A good start would be to ask, "Have they been declared by Congress after due deliberation?" The last time this happened was WWII, which was also the last time we fought to actually defend the people and borders of the USA. Ever since, politicians and corporatists have bypassed and tamed Congress to go along with their Imperialist predations. They pick a resource they want to exploit and find a way to make the people living there our enemy.
Excellent post. The posts here which cite WWII fail to recognize both the legality of US participation and the need to preserve our own nation. In addition, they also fail to recognize the rise of the military-industrial complex first mentioned by President Eisenhower in 1960.

Since 1960, the foreign wars in which the US has been engaged have been illegal (no declaration by congress), immoral (the causes have been fabrications), and immensely expensive in terms of blood and treasure. They have, however, been extremely profitable for large corporations and the influence of the Pentagon.

In 1949, the National Security Council was established and subsequently subverted the powers of congress to debate upon military issues and to declare war, which is mandated by the Constitution.

No major war since 1960 has been just or legal. All have been started or extended by Pentagon manipulations. The Gulf of Tonkin incident was the justification for escalation of the Viet Nam civil war. The Iraqi invasion of Kuwait and subsequent Gulf War was caused by State Dept. instigation. The US convinced Sadam Hussein that we would do nothing if he invaded. He did and the Pentagon used it as an excuse to mount an attack. The current 'war against terror' is a misnomer as we have goaded Muslim extremist groups into attacking American interests. Bin Laden himself was quoted as saying this was the justification for 9/11 as it continues to be.

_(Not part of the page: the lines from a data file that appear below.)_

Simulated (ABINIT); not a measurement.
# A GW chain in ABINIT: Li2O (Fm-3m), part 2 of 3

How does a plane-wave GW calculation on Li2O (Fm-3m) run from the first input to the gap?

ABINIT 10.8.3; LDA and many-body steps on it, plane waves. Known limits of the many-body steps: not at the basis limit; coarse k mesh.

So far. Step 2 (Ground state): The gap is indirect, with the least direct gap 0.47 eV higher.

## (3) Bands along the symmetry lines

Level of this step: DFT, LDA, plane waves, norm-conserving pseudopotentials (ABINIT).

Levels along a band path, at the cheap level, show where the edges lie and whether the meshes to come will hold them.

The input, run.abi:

The purpose of the war on terror is to keep the US population in line with Pentagon agendas by means of fear. The result will be increasing restrictions and loss of liberty, continuation of war in several locations, and increasing economic pressure.

We cannot sustain war and military adventures throughout the world. Either by popular demand or economic pressure it will eventually stop.

How much damage will have been done to our way of living by then and how many of our liberties will have been lost?